Kansas coach Bill Self talks to reporters following the Jayhawks' 81-66 victory over Oklahoma State on Feb. 11, 2012.
Kansas defeated Oklahoma State, 81-66, on Saturday, Feb. 11, 2012, at Allen Fieldhouse.
Elijah Johnson admits it was nice to see his shot go down a few times during Saturday’s game.
Still, the Kansas University junior guard says his offense isn’t his focus.
“I’m not paying it any mind,” Johnson said following KU’s 81-66 victory over Oklahoma State on Saturday. “I’m trying to be good on the defensive end. Offense is going to come.”
After going scoreless Wednesday’s against Baylor, Johnson provided KU with an offensive boost in the first half against OSU. He went 4-for-6 from the floor and 3-for-5 from three-point range, posting 11 points, four assists, two steals and no turnovers in 15 first-half minutes.
Johnson said making early shots — he made two of his three-pointers before the first media timeout — helped get him going.
“It shouldn’t be that way, but it’s just human nature for it to be a totally different ballgame for you,” Johnson said. “You’ve just got an extra little juice going to get turned up defensively and offensively.”
Johnson was a big reason for KU’s defensive success against Baylor on Wednesday. Matched up mostly against three-point specialist Brady Heslip, Johnson barely allowed the sophomore to get a shot off.
Heslip’s one three-point attempt against KU was a season low, while he failed to make a three for just the second time all season. It also was the second time this year Heslip failed to score a point.

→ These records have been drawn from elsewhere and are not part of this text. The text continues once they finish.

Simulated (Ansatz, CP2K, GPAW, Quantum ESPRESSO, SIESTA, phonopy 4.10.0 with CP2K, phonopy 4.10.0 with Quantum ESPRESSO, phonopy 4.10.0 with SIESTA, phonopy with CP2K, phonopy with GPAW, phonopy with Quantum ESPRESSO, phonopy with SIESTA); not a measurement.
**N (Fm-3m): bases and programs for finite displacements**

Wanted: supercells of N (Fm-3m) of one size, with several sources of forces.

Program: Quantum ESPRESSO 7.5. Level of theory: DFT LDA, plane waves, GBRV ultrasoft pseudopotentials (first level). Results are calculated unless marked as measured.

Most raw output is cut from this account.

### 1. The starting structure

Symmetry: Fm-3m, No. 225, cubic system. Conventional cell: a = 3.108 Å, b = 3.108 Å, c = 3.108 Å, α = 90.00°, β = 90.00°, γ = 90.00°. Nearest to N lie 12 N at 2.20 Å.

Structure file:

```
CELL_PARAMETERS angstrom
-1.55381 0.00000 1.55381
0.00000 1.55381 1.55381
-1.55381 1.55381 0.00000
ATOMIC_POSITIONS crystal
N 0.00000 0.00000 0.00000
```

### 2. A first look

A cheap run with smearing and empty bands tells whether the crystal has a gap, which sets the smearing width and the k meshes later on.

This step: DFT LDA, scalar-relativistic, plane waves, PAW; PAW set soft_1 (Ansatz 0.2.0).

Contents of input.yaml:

“I’m more excited to play defense than offense. I feel like it makes me calm,” Johnson said. “Most people that think about offense get amped and get going, but when you think about defense, it usually just calms you down. Because you know what you’re doing, where (on) offense you don’t know what situation you’ll be in.”
Johnson was critical of his defensive effort against OSU guard Brian Williams on Saturday. Williams, who averages 8.1 points per game, scored 11 points, making two of six field goals and seven of eight free throws.
“I could’ve been there faster. I could’ve shut a lot of plays down if I just did one small thing,” Johnson said. “Just being aware, being alert, I could’ve changed the game eight to 10 points.”
Johnson finished with 11 points, going 4-for-9 from the floor and 3-for-6 from three-point range.
Johnson’s three treys were the most he’d had in a game since Jan. 14 against Iowa State.
Coming into Saturday’s game, Johnson had been struggling from three, making six of his previous 30 (20 percent). His season three-point average also had dropped to 28 percent.
“I think those shots that he was taking tonight are the same shots he’s been taking. He just hit a couple tonight,” KU guard Tyshawn Taylor said. “Once he got off to a good start, I definitely started looking to him more.
“Elijah’s a streaky shooter. He can get hot, so when he gets hot, we want to ride him.”